You know those days when you wake up and look outside and you’re less than even remotely eager to go outside and face the miserable cold? Lift operators, or “lifties” as they’re sometimes referred to, don’t have that luxury. They’re out there every day of the ski season, from Thanksgiving to Easter, often before sunrise until after sunset. For that reason I’d like to officially declare today “Lift Operator Appreciation Day.”
Lift operators are an interesting mix of old longtime locals and young vagabonds from all over the globe, male and female, international and domestic — each with their own interesting story. Introducing yourself and forming a rapport with the lift operators is an important part of being a ski bum. It bolsters that interconnected family feeling of being up on the hill all the time, and plus, it’s just being nice. As if you haven’t already noticed, skiers can be a hot-headed snooty bunch.
I’ve seen skiers arguing and fighting in the gondola plaza while jockeying for position on powder days, and even heard tales of ski-pole sword fights breaking out in the staging area. One time a skier took a full swing at me with his ski pole and hit me across the back of the legs and rump. I could’ve reported it to the ski patrol and in retrospect, probably should have. Maybe someday soon I’ll repay the favor.
Lift operators are excellent sources of information, as they are fed inner-sanctum employee-only classified data about every imaginable on-mountain soap opera. A carefully placed comment or question can yield some interesting tidbits for savoring on the lift ride to the top. I do some of my best thinking on the chairlift alone, with the bar up.

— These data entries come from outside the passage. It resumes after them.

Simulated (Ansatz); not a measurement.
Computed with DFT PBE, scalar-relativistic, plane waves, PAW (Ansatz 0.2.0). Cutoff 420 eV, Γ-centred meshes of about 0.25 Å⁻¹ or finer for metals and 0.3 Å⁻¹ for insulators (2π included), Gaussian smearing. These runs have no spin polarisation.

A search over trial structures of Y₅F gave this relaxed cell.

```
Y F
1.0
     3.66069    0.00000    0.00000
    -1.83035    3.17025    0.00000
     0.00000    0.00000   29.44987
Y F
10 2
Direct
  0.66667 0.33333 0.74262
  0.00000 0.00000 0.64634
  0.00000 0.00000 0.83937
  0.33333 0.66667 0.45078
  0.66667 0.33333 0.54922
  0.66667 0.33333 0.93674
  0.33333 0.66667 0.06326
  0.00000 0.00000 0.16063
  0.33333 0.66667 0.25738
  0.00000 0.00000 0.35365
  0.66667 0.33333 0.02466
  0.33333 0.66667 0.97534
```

I find it irksome sharing a chair with a stranger that suddenly slams the safety bar down. It probably stems from riding Lift 2 over the Toilet Bowl on Buttermilk as a child — too small to reach the bar, and having to clutch onto the chair itself for dear life. Man, that thing used to come around the bull wheel fast. The lift operator would grab you by the front of the pants, lift you up and wham — slam you into the chair.
Lift operators are powerful and important. They can play a crucial role in giving their particular lift a theme, or a vibe, if you will. Some make sculptures at the base, draw elaborate pictures on the dry-erase boards, have good music cranking, or put out a trivia question to stimulate intellectual thought. My favorite lifts are the slow-speed doubles that actually challenge the lift operators to “load’ the skier onto the lift.
The Deep Temerity lift at Aspen Highlands sticks out, as it reminds me distantly of the old Loge’s lift. The crowd at the maze was always colorful and excited to ski the newly opened Steeplechase terrain. Eager shouts of “single?!” often rang out to those in search of an innocent chairlift companion, or something obscenely different.
The lift operator at the bottom of Loge’s was a real character. I was just a punk at the time, but still remember his technique and wacky banter. He used to grab onto the chair as it approached and skitched it as if sliding into home plate. He actually loaded you every time, as opposed to just letting the chair hit you — which by the way, is not the lift operator’s fault if it does. It’s your responsibility to actively sit into the chair — before it sits you.
What do lift operators know that everyone else doesn’t? I’m always amazed by how happy they are all the time. They seem to be the most consistently even-keeled group, and they don’t even get to ski. The have to stand there at the bottom of the lift and listen to everyone come through and tell them how “awesome” the skiing is, or in some cases, how bad it is. So one day this week, I decided to ask a lift operator at the bottom of Ruthie’s lift how he liked being a liftie.
He went on to shower praise on the Aspen Skiing Co., the locals, his peers and the job itself.
As I was whisked away on the high-speed triple (it used to be the first ever high-speed double that miraculously morphed back into a triple one summer), I silently marveled at the refreshing nature of my conversation with the lift operator.
His remarks were unbelievable in the sense that the usual response this time of the year is everyone’s “over it,” or in some kind of foul mood. Lifties rarely complain and no one ever tries to stick up for them. If someone did try to represent them, they’d probably be embarrassed and tell them to shove-off.
So next time you’re out skiing, let the lift operators know how thankful you are for them being out there every day, and if you have anything to offer as a token of your appreciation, now would be a great time to do so. It’s never too late to introduce yourself to a lift operator.
After getting to know them and seeing what a consistently positive outlook they have and the pride they take in the job, they definitely don’t have a horrible gig. Thanks to the lifties for another great season.